Few monarchs could become novelists. They wouldn’t be able to develop the practice, or possess the necessary temperament. No monarch could sit in the corner of a room observing, or walk the streets unnoticed. They don’t have much of a chance of a long morning working quietly, without interruption, or of seeing what ordinary people are like at their most natural and unselfconscious. (Imagine what changes would have had to take place in Edward VII’s life before he could have thought of writing fiction.)
If they are never going to have the chance to observe and to write, they are also unlikely to have the disposition to do so. The future monarch will be assured from birth that his is the existence that matters. The world as seen through other eyes is a faint, unimaginable place, and the practice of the novel, which springs from wondering what it might be like to be other people, is not one an anointed king-emperor is likely to master.
To all of this Queen Victoria was an immense exception. She certainly did have the right character to be a novelist, even if most of the major influences of her life warned her against fiction — her mother, Lord Melbourne and Prince Albert thought novels an improper and wasteful distraction. Nevertheless, she read Oliver Twist with immense interest, and other masterpieces — along with some rather lesser works. Her secretary Ponsonby was once trapped into saying at the royal dinner table that Marie Corelli appealed to the ‘semi-educated’, not realising what a favourite she was with the Queen.
Victoria had an irrepressibly romantic nature, and public policy repeatedly found itself being directed by her weakness for figures like Melbourne and Disraeli. Beautiful German prince-suitors, reminiscent of the chivalric ideal — such as Sandro Battenberg, who married Moretta, the Queen’s Prussian granddaughter — were often favoured by Victoria for romantic rather than rational reasons. She loved a dramatic coup de théâtre, such as sending a telegram denouncing Gladstone’s conduct in Khartoum en clair, rather than in code, so that everyone along the line could read and disseminate it. Her imagination was seized by the lives of others. This was surely the appeal of John Brown, in particular, at Balmoral; in that Scottish remoteness, peculiar and unique lives could be retold without all the barriers that a queen’s position normally required. Indeed, Balmoral life enabled her to become a published author, with her two-volumed Leaves from the Journalof Our Life in the Highlands, of which she was very proud. When she finally met Dickens, she presented him with a copy inscribed with a humble comparison of their relative status as authors.

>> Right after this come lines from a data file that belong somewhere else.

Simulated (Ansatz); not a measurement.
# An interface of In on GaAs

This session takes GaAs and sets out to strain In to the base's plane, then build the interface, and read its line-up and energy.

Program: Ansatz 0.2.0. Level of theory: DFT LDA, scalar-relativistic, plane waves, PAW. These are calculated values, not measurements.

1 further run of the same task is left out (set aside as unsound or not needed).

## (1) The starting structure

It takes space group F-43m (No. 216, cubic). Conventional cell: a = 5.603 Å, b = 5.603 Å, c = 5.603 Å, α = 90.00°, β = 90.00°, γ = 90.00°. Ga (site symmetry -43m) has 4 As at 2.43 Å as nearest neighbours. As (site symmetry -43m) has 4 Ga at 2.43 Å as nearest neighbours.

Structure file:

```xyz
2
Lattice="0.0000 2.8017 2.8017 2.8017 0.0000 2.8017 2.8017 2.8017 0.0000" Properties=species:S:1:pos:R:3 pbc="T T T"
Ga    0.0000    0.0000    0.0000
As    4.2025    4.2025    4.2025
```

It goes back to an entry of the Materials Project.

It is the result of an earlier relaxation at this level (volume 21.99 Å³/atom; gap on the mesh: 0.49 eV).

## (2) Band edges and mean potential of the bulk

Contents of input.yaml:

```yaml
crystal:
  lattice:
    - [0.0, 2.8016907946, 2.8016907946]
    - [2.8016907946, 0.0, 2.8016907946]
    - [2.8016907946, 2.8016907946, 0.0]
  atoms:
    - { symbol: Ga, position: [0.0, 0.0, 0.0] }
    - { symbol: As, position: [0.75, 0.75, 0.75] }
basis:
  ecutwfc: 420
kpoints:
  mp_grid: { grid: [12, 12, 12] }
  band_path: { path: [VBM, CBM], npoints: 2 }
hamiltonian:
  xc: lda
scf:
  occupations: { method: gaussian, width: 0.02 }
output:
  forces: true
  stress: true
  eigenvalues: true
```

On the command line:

Glimpses of the novelist are evident in romantic scenes in her private journals and letters. The farewell to her daughter Vicky — who had just been crowned empress of Germany, and whose terminally ill husband was within a few days of a terrible death — is a good example of the type of writing the queen was capable of:
I kissed her again and again. She struggled hard not to give way, but finally broke down, and it was terrible to see her standing there in tears while the train slowly moved off, and to think of all she was suffering and might have to go through. My poor child, what would I not do to help her in her hard lot.
Victoria also had the novelist’s gift for the resonant detail, remembering in late middle age how disgusting it was to kiss her uncle George IV because of the ‘greasepaint’ he wore, and recording in her journal of the morning after her wedding the sexy details of Albert putting her stockings on her, and of watching him shave. The amazing ragbag of objects she was buried with — Albert’s dressing gown and a plaster cast of his hand, a lock of John Brown’s hair, rings, chains, lockets and her wedding veil — show how, like a novelist, she associated inert objects with individual lives and personal connections. She also had a good ear for dialogue. Melbourne leaps out of her early journals with his languid utterances: ‘I’m afraid to go to church for fear of hearing something very extraordinary,’ is recorded by her.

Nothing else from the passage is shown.